You can, of course, also just grind up the mint and create a suspension (just like with matcha or hot cocoa), though you will generally want dried mint for that. Fresh mint will give you a paste instead, and while that can be used to create a suspension, it will usually be a lot stronger in terms of flavor.

  • How about muddling fresh mint? Commented Apr 29, 2021 at 0:16
  • @ScottSeidman Muddling largely is just a means of speeding up an infusion or improving the efficacy of percolation. A mint julep, for example, is just an infusion of mint which happens to use bourbon as the solvent instead of water (with ice and sugar mixed in). Commented Apr 29, 2021 at 11:37

You can grind dried mint in any blender or food processor. You don't need a particularily good blender, as long as the mint is dry enough you should end up with something similar to Matcha Tea, maybe a bit more coarse.

If you're not happy with the result you can use a mortar and pestle to make the powder finer, but be aware that it is a time-consuming process.

As the other answers already explained the powdered mint would not dissolve; however if mixed vigorously (as you'd do for matcha) it will take much less time to steep.

The beverage will also have a different (most likely stronger) flavour and texture due to the mint leaf particles in suspension.

Whether the faster steep time is worth drinking a "chunky" tea (or the hassle of filtering the tea through a coffe filter) is up to you.


Leave the mint tea in a ultrasonic bath overnight and most of the mint will be pulverized into the liquid. Add some soy lecithin as a emulsifier depending on how oily/waxy the mint plant is.

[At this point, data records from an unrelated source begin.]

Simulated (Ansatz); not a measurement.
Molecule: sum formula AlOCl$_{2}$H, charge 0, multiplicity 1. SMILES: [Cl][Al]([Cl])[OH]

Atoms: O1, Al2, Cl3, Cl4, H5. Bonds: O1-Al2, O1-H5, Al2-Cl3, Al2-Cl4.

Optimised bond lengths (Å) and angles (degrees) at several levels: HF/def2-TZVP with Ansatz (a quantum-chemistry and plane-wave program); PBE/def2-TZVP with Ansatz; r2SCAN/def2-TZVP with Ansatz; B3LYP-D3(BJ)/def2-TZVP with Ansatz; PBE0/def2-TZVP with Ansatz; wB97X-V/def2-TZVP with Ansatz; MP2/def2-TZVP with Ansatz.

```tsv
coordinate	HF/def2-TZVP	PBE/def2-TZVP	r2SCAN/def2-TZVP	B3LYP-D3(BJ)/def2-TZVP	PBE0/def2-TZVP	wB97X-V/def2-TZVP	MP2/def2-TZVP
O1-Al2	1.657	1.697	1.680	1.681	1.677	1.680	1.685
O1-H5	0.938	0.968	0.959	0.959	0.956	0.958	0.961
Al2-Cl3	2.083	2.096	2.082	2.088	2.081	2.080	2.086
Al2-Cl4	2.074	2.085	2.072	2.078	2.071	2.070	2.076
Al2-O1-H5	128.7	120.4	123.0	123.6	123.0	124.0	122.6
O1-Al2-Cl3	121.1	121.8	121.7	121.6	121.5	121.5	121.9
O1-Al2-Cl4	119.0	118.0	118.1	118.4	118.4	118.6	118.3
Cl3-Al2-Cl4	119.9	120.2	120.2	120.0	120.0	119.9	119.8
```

Though I never tried this with mint, it works well with green tea and comes out like a matcha tea hybrid.


Yes, you can, the water wil taste kind of minty then because the flavor of the mint is strained into the water.

  • 4
    Do you really mean “dissolve” (like sugar) or rather something like “extract the flavor” (like for tea or coffee)? You mention straining? The question explicitly says “dissolve”?